The role of the humble hotel restaurant needs a radical rethink. Peter Bierwirth, president of EHMA, says inspiration should be drawn from the exciting new developments found in other sectors.

By Peter Bierwirth

Let’s face it, most restaurants are boring and there are many reasons for this sad state of affairs. A full-service hotel needs a restaurant for a variety of events, such as breakfasts, business luncheons for conference guests and dinner buffets for tourist groups. It is an all-purpose place that cannot be styled like an Alpine chalet or a Greek tavern.

The hotel restaurant has a set of criteria. It must be seen to be as flexible as possible with the ability to seat a young couple, as well as a group of 25 from an international company. Tables and chairs must be movable, and lighting, air-conditioning and ventilation should be able to adapt to flexible seating. It is difficult to please everyone – and often the innovative ideas of creative designers end in the wastepaper basket.

This is seen in hotels of all categories, brands and locations. The esteemed traveller is faced with designs seen many times before, such as the ‘international’ menu cards serving multiple variations of Ceasar salads, Wiener Schnitzels and entrecotes, with the only questions being: how long does it take to be served, how does it look this time and will it taste like the last time?

No wonder that most guests prefer to dine outside, even asking a pizza service to deliver room service so they can watch TV with their shoes off and feet on the table.

Many hoteliers don’t even complain, saying that their restaurant doesn’t yield anyway – meaning that every guest staying away is a good guest. But that’s not an option for the businessman or for the genuine hotelier.

New take on hotel dining

“There are hotels with restaurants so inviting that guests pick them because there’s life.”

With competition mounting and new ideas popping up, ‘daring’ hoteliers are exploring new ideas. According to location and guest segments there are now hotels with restaurants so exciting and inviting that guests pick them because there’s life and action.

These establishments are places of communication with lots of attractions.

A mix of interesting people, young and old, looking for entertainment and an exchange of ideas is appealing. The everlasting combination of ‘culture, art and cuisine always finds the kind of guests who are the ‘spice of life’ in our hotels.

So why do so few hotel chains – the exception being Mandarin Oriental – with professionally trained hotel staff leave the field to newcomers or foreign restaurateurs who are scarily successful at creating all sorts of new exciting places?

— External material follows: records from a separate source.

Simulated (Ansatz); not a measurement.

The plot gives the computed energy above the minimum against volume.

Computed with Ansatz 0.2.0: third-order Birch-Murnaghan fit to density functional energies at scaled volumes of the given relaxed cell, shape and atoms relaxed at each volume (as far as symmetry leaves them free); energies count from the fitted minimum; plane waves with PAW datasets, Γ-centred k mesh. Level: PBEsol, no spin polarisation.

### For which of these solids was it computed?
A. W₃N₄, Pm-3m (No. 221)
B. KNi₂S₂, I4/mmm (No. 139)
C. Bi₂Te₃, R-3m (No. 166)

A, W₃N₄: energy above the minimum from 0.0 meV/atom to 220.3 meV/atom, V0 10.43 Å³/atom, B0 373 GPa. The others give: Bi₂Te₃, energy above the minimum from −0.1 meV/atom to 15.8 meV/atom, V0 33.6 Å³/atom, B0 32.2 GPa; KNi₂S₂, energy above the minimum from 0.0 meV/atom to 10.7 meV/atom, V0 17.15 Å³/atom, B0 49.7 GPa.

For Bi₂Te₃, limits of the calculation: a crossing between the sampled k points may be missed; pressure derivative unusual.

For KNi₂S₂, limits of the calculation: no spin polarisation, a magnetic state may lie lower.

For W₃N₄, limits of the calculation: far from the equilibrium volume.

London is a melting pot of ideas that is expressed in an array of boutique hotels and incredible restaurants. In Hamburg, where some of the most interesting restaurant / hotel concepts have far survived their trial period, the Gastwerk Hotel and the East Hotel make almost as much money with food and beverages as they do with accommodation.

Culinary attraction

Recently, new forms of restaurants have appeared such as Bar Boulud (Mandarin), Sketch, Roka and Zuma, Dalesfordorganic and La Fromagerie, some teaming up with grocery stores, garden centres or department stores.

“The hotel restaurant must be seen to be as flexible as possible.”

Menu cards are being replaced by electronic tables (Inamo in London) or devices similar to iPads (La Baracca in Munich).

They are so popular that even in the German province of Bielefeld you can see the impact on the gastro scene – yet we are waiting for the first popular hotel chain to focus on the traveller who chooses a hotel because of its fantastic restaurant. It’s about time, isn’t it?